A year later, a few days after the Wildcats lost the A-League final, Lilley was told that Hershey Entertainment and Resorts would no longer fund the team. The Wildcats went from league runner-ups to a defunct team in a matter of days.
“It was really, really disappointing and frustrating,” Lilley recalled.
The Harrisburg City Islanders would bring pro outdoor soccer back to the region in 2004 and had a similar track record of success before the team was put on hiatus two seasons ago. The legacy of soccer in central Pennsylvania that dates back to a Harrisburg Heat indoor team Lilley, Pulisic, former City Islanders head coach Bill Becher all played for remains with the continued impact players from that region of the state have had on the game.
The Olympic qualifying tournament in Hershey remains as a historical marker of that fact.
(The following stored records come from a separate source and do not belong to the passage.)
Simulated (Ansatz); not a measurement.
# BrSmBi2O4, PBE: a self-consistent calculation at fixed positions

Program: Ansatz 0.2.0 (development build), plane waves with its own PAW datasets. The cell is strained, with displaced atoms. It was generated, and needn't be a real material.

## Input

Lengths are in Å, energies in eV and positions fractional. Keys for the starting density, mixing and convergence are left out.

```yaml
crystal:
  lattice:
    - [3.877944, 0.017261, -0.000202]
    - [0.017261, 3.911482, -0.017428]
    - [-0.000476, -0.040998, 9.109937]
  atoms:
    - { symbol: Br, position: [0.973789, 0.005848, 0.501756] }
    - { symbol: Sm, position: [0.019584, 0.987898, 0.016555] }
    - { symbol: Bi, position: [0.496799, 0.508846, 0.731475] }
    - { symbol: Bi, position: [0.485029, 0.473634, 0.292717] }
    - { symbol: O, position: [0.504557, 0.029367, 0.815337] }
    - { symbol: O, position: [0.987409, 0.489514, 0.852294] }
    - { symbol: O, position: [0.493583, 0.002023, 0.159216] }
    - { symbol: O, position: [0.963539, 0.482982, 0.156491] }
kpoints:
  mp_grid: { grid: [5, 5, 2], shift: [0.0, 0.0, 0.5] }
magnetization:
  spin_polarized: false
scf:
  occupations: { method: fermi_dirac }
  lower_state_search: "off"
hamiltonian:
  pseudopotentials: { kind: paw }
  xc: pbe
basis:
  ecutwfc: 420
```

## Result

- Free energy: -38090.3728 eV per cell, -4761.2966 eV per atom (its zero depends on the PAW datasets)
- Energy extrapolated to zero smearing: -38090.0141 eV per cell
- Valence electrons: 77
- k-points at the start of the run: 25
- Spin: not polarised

A decade before MLS finally came to town, Hershey was the epicenter of soccer not only in Pennsylvania but in the country, if only for those five nights that saw the U.S. come up short in the final but still qualify for the Olympics, something they’ve done only once since. The team made it to the semifinals in Sydney, falling to Spain in the semifinal.
“That was honestly one of the coolest experiences of my career,” Albright said. “I’d probably put the Olympics at one for me because I didn’t play at the World Cup. The World Cup would be two and qualifying third because of where it was and the amount of family that was able to be at the games.”